Remembering All That is Loved and Lost During the Holidays
There are two kinds of Christmas trees in this world: decorative ones, and historical ones. Let me explain.
Decorative trees, like the ones you see in department stores, are perfectly put together as one unit. Color coordinated and usually thematic, these trees are an elegant addition to holiday décor. Lots of people love these kinds of trees, and they are truly beautiful.
I, on the other hand, am a historical tree sort of person. From the time I was little, we always got one ornament a year to add to our stockings, from Mom’s interpretation of something that symbolized that year. Each December as we decorated the tree, we would get to go through our box of memories and smile at the happy thoughts it would bring: a crumbling peanut reindeer from 1982, Garfield, a trinket from a trip, a symbol of a new home.
When I was older and on my own, Mom gave me my ornaments that I had collected over the years to start my own tradition, and that is where I began to understand the emotional wallop of the holidays. The first time I pulled out an ornament belonging to a dog who had died that year, I cried for an hour. It was a good catharsis, but unexpected.
Mom briefly undertook the task of buying an ornament for each pet during the year, but quickly realized this was a bad idea. At my highest I had four animals, and during a particularly rotten year (2009) I lost three of them for unrelated reasons. That Christmas, I opened the first package to find a Golden with glued-on angel wings, which of course made me cry, then I looked in dread at all the piles I still had to open. The holidays always seems to magnify one’s sense of loss.
In many ways the tree is a symbolic 3-D family history book, growing heavier each year with the weight of time’s passage. Now that I have two kids, they’ve started their own traditions and their own collections, and I have my own bittersweet moment as I see them graduate from “Baby’s First Christmas” rattles to Barbies and Legos. That, too, will change soon.
Each year I think the tree holds all it can, but we always manage to find room for just a few more. But this year with my mother gone, there’s one less family ornament to buy, one collection that has reached its completion. Now the task of ornament shopping and family recordkeeping has passed to me. And this, too, is a slightly bitter pill to swallow.
It is the first year this holiday is more pain than joy, and the tree a reminder of so much lost as well as so many memories gained. But we put it up anyway because that is what we do, and that is part of being human; recalling our history and all it entails.
Despite its subdued tone, I am glad we are not ignoring the holiday altogether, because that would kind of defeat the whole meaning of the holiday. Almost all of my boxes are still in storage, the lights and the bows and the garlands, the stockings and the icicles and the merry music boxes. They will have to wait until next year, those twinkly drops of cheer I don’t quite feel.
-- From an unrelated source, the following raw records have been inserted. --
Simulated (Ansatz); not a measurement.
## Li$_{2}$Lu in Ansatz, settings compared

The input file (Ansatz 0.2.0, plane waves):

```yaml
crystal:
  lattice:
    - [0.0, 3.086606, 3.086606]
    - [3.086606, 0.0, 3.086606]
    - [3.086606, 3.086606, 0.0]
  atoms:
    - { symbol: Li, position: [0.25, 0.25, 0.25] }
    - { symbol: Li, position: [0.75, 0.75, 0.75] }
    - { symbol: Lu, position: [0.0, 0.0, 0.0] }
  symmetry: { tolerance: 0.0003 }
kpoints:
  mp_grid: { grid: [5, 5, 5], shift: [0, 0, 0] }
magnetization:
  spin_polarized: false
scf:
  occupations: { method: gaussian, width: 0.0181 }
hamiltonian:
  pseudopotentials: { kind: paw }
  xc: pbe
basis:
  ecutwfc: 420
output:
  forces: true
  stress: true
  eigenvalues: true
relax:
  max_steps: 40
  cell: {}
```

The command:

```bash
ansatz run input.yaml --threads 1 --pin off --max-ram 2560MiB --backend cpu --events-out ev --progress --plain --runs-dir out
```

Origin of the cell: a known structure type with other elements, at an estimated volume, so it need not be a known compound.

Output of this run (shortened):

We do, however, have our tree, in its most simple form- just the tree, some lights, and the weight of a thousand memories in the form of all our precious ornaments. It is the book of our family. At night I sit on the couch with my dog and contemplate how much has happened, in a time that feels simultaneously short as a blink and as long as a light year. And in that moment, I am glad.
A Merry Christmas to all who are celebrating, and may the day bring you and yours much joy.